I have a group of agents, about 50-60, which go offline randomly. The agent is running, but in Agent Management it has communication issues, and the node shows as down. It's not a firewall or region issue, other agents communicate fine (1000's). The one thing I am finding is the C:\ProrgamData\Solarwinds directory is large (1.5 - 3+GB), and has a lot of files in it, 6,000-48,000. I'm experimenting with cleaning out old log files, and in many cases I just set the node to ICMP, uninstall the agent, re-install the agent, and put it back to Agent. Too early to say if this has fixed it long-term.
Is it possible the agent falls over / stops communicating when there are too many files in this folder? If it had an array limit, somewhere, with a dim for the array of, say, 5,000 files, and it encounters 5,000+ files, would that cause it to fall over.
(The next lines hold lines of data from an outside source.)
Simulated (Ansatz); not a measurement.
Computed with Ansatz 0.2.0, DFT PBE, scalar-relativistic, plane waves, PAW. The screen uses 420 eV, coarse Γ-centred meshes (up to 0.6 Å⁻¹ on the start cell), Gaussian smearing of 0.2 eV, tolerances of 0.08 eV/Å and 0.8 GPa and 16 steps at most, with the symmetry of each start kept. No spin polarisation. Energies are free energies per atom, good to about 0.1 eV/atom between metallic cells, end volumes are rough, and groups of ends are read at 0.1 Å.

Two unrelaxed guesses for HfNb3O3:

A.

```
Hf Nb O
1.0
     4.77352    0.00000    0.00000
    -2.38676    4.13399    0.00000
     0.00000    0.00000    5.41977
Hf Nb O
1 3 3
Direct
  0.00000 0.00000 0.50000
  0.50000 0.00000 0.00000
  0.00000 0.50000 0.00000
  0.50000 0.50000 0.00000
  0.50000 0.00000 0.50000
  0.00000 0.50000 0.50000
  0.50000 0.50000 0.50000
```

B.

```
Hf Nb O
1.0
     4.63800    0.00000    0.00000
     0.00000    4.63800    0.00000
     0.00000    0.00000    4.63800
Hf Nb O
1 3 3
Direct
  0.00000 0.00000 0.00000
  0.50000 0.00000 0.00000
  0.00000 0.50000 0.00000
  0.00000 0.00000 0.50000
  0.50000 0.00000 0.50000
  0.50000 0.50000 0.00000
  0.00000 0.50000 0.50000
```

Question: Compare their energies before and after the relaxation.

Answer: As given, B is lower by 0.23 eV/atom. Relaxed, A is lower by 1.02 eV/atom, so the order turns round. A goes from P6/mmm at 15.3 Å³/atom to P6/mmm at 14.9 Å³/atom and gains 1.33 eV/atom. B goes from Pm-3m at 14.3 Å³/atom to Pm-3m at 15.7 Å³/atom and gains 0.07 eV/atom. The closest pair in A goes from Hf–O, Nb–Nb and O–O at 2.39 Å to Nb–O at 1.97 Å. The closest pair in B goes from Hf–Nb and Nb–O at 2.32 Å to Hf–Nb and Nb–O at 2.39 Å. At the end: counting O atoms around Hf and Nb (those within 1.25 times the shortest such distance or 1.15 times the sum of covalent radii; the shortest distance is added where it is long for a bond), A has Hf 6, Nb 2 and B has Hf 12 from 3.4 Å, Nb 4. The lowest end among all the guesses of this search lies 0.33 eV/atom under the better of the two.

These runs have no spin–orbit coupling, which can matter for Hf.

Has anybody else seen this behavior? I haven't logged a call at this stage as RC2 is out and I've been testing that, and plan to go to that very soon after it is released, so obviously that will be a new agent. My agents are 2.2.860.0.
If I stop/start the service the agent will come back on-line, but goes off again a day or two later, it seems to be the same ones, hence the permanent fix seems to be a wipe/re-install, or I'm just trying a clean of the old log files on some. I was pretty shocked to see over 48,000 files in this folder on one machine.